After graduating high school with approximately eighteen other students, Trent’s parents encouraged him to pursue professional aeronautics at University of Alaska Anchorage, during which time he earned his private pilot’s license and instrument rating. By then, Trent had 95 hours—he also had an epiphany. He thought, “Why do I need to pay all this money to be part of a university setting when I could just be part of a flying club?” This was a defining choice in two ways. First off, he paid far less per flight hour than he did renting a plane—not to mention he saved on tuition fees. Perhaps more importantly, though, joining a flight club exposed him to tailwheels and ski planes—the latter particularly is a specialized type of flying that few people have access to, let alone consistently, but which nourished Trent’s adventurous side. “Flying on skis was awesome. It made flying this total open abyss where you could go, especially in Alaska. You’ve got lakes everywhere, flat surfaces, and tons of snow. As long as you’re being careful you can get there on skis.”

Trent and I met in Alaska at our first aviation jobs, albeit in much different capacities. Trent was essentially a co-pilot and I was the office manager/flight coordinator for the same company. I was starry-eyed about the unique brand of flying it showcased. In high school, I attended a career day pilot’s talk, but my dreams of adventure were dashed when the speaker painted a limited reality of airlines, military, or both. But Alaska offered something different: the opportunity to fly in in unique places and tinker one’s career around a nomadic lifestyle. At the time of employment, Fly Denali and Talkeetna Aero operated jointly—Fly Denali landed climbers and tourists on Mt. McKinley’s (Denali’s) glaciers in ski planes, while Talkeetna Aero employed twin engines equipped with supplemental oxygen to fly over the mountain’s summit at 20,306 feet. Eventually, Trent would fly both types of aircraft as pilot in command, but back then he was second in command in the twins. Trent’s aviation career was just taking off.

Stony Hill 001

Office with a view

After the summer at Fly Denali/Talkeetna Aero, with about 575 flight hours logged, Trent went to Bethel, Alaska and became a bush pilot for Grant Aviation. At this point, it’s useful to define what a bush pilot is precisely, since the term bush pilot is often sloppily used to encompass all Alaskan aviation.

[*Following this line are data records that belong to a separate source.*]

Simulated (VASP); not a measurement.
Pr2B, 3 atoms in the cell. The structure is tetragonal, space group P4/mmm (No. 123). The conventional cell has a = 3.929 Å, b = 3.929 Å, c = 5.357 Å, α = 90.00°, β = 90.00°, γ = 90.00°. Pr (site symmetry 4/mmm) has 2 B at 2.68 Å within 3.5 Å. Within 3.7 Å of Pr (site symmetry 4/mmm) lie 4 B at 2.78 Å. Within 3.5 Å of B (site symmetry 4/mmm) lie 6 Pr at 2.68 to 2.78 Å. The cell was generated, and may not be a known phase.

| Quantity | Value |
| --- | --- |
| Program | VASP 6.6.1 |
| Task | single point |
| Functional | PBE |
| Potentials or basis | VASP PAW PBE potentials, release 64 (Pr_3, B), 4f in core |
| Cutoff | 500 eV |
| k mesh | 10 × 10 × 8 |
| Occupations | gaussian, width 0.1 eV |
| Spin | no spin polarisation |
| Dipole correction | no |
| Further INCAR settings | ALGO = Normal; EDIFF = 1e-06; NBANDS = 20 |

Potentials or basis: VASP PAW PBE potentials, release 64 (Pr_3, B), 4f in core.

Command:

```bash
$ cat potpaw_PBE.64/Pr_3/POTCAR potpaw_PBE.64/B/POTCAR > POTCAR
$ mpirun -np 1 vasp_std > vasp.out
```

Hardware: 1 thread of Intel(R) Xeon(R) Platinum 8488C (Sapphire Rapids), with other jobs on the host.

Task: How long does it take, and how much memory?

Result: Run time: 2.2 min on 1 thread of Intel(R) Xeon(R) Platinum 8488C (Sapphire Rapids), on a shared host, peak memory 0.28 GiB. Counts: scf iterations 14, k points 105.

Trent with a 98 yr old woman in Western Alaska, who made him a fur hat from beaver and seal.

Trent with a 98 yr old woman in Western Alaska, who made him a hat from seal and beaver fur.

The majority of Alaska is cut off from the road system that connects the state to Canada and then feeds back into the contiguous United States—a fact which pleases most Alaskans. Case in point, when the only road into the fishing community of Valdez was annihilated by an avalanche last winter the town shrugged it off and used boats to fill the void. Boats, sled dogs, snow machines, and bush planes are the unifiers between communities off the road system. “You can fly five minutes out of Anchorage and you’re out in the wilderness, but you’re not a bush pilot, you’re taking off out of Anchorage,” Trent explains. Most pilots agree that a pilot’s point of origin and intended destination must be off the road system to qualify as bush flying.

Winter flying in Western Alaska is not only off the road system, but it’s often brutal, and Trent’s experience was no exception. “That was pretty real. It was super windy, it was super slick, the runways were just solid ice.” Most Januaries produce more snowfall, but it was a warm winter. “Everything was, like, water over ice with little bits of peat gravel showing through.”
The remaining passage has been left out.